Artest Returns to Team After Meeting with League

by Jeff Tzucker
by Conrad Brunner

Feb. 27, 2003

Indianapolis, Feb. 27, 2003 - After spending Thursday with franchise President Donnie Walsh in New York for a meeting with NBA executives, Ron Artest was expected to rejoin the Pacers for Friday night's game against the Milwaukee Bucks - although coach Isiah Thomas did not say if he would return to his usual spot in the starting lineup.

What happens thereafter is entirely up to Artest.

Suspended for the third time this season - but the first time by the Pacers - Artest was left behind when the team traveled to Boston, where it dropped a 71-69 decision to the Celtics on Wednesday night. Artest was punished because, on the way into the locker room after an 83-78 loss to Washington the night before, he grabbed his framed photo off the wall and smashed it to pieces.

Thomas immediately told Artest of his punishment and said after practice Thursday he did so "to help him and to help our team."

"Sometimes you have to do things that you don't necessarily want to do or don't like to do but the situation calls for you to act, and you must act," Thomas said. "In the long run, you've got to be a team that plays with great discipline and great concentration in order to be champions. If you're not disciplined enough in your person and you can't sustain concentration for a 2½-hour period, it's going to be tough for you to wear the championship ring."

Artest clearly has not been himself since returning from his second NBA-imposed suspension of the season, four games heading into the All-Star break. Since then, he has averaged just 10.8 points, shot .300 from the floor (30-of-100) and .222 from the arc (8-of-36) while committing 24 turnovers (3.0). In his last three games, he was 6-of-30 from the field (.200) and 2-of-14 from the arc (.143).

His slump coincides with a six-game losing streak, the Pacers' longest since the 1992-93 season.

"It's hurting the team because he's a big part of our team," said Al Harrington. "For most of the season, everybody including us would say he was the Most Valuable Player on our team because he was playing in his image. We're missing him right now, but he'll be back."

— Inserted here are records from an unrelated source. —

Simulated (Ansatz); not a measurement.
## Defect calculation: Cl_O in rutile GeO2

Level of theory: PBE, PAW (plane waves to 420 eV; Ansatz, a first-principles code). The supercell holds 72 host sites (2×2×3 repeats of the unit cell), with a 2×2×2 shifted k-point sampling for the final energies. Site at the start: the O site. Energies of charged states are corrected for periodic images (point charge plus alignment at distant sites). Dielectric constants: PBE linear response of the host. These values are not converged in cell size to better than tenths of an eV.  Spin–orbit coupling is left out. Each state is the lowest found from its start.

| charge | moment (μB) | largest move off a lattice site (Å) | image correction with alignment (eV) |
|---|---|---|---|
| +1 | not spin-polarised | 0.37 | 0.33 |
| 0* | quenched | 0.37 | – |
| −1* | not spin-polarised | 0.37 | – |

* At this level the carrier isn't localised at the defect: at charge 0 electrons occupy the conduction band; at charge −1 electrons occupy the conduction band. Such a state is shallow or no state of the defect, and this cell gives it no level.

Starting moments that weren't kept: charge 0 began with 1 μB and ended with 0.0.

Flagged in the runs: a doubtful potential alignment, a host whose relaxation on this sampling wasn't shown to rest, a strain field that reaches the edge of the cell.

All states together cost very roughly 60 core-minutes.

Thomas and those players who met with the media after practice continued to voice their support for Artest - although it has become clear that the level of patience with his discordant play and aberrant behavior is dwindling.

"For us to be a successful team, and as successful as we were earlier in the year, Ron was a big part of that," said Reggie Miller. "By no (stretch) of the imagination would we ever turn our backs. Hopefully, there'll be some type of resolution between him and the league.

"He plays hard and sometimes he crosses the line. But as a teammate, you've got to be able to pull him back. There's been some times when I scratched my head, and there's other times when a lot of things he does have helped us win. Sometimes you've got to take the good with the bad but he has to understand when he feels he's crossing the line, and that's where we're somewhat in the gray area."

The Pacers have gone 3-6 in games Artest has missed this season, eight due to suspension, one due to illness.

"It's not hard to support him," said Harrington. "We're behind him 100 percent. He's got my back. He's still my boy."

Though the meeting came one day after Artest's suspension, it actually was scheduled weeks ago as the league and the franchise sought to solve what has become a growing dilemma for both.

"You never want, especially a player young in his career, to get labeled or have a black cloud hanging over his head," said Miller. "Hopefully, they can come to some type of resolution and work out whatever differences that he has with the league and what differences the league has with Ron."

Thomas concurred.

"It's a good thing that the league wanted to talk to him," Thomas said. "From time to time they've done this with several different players in the league. Anyone who has the opportunity to sit down with Ron will see he's a very caring young man, and he does have some issues he's trying to deal with and trying to overcome.

"Anyone who has the opportunity to sit down and get to know him, they want to try to help him with those issues. We're trying to help him. He has the potential to be a great basketball player, and he is a great person. He has some things to overcome and we'll try to work with him on overcoming those things."